Little jellyfish of feeling
Are your tentacles carrying poison
My heart is ready to fly
Through the oceans in your eye
We we we are ready for anything
Slipping over the ocean floor
Raising up your thorny tail
Im the wind in the sail
My feet running from your cadence
Im singing joy joy joy
But the colors are all wrong
Theyre starting to smear in the rain
Of your words
So im trying to dance
Past what you think
And into the space of sand ive been left with
Two feet of open space where all i need to know
And your grace
Let your mercy fall on my face
Roll like oil over my lips
My eyes are closed as i hope in you
In the darkness
In the darkness
In the darkness of this pit
Do you want to know?
Know how deep my depravity goes?
Ok, here’s the second part to that question.
#2 question if you want to know just why and how deeply i should dislike myself.
Do you ever wish that someone could die so you could be happy?
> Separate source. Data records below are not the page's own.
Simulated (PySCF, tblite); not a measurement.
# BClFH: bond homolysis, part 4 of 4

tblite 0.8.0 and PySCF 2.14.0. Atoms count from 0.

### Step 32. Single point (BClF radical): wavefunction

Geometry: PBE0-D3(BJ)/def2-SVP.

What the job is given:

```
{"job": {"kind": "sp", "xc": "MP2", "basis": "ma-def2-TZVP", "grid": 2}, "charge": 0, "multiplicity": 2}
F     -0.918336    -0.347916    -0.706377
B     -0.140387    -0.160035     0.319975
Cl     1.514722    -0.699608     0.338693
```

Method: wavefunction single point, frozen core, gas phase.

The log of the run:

No, no, no. I don’t mean like that. Yes, i know. At some point every single one of us has dreamed someone could die and then we believe everything in our life would be ok. Because comeon. Honestly some people are too bad to live. They’ve hurt you or i and they will hurt again. The world would be a better place without them.
But no. That’s not what i’m talking about.
I’m talking about when you meet this guy who’s incredible. And you covet him. And you think perhaps in the future maybe his wife, who is beautiful and nice and who this man adores and you even like her, this lady could die and you could have that guy all for yourself. And that thought kinda pleases you.
And you realize even if you never ever broke a single law of God that that thought right there disqualifies you from ever throwing a stone.
You know what i’m referring to?
That story in John chapter 8 where the people all gathered around a woman who the religious leaders had caught cheating on her husband – and they asked Jesus as a teacher, what they should do.
Verse 7 reveals what happened:They continued to question him, so he stood up and replied, “Whoever hasn’t sinned should throw the first stone.”
Then John writes that they all started leaving till only Jesus was left.
There musta been so much anger and fear in those mens hearts. If even one of them had a thought of doing something they knew they couldn’t. Because for sure another man in the crowd knew something about every other man that would disqualify him from throwing a stone. And if he did anything or said anything he would be known as a liar. Thus breaking another law.
I am totally and utterly disqualified from stone throwing.
This both angers me and humbles me.
Angers me because sometimes i know i’ve been legitimately wronged. And i’ve gotta lay down my rock and leave that person with Jesus, and i know he’s gonna forgive them.
Humbles me because i know when its my turn to stand before Jesus he will forgive me too.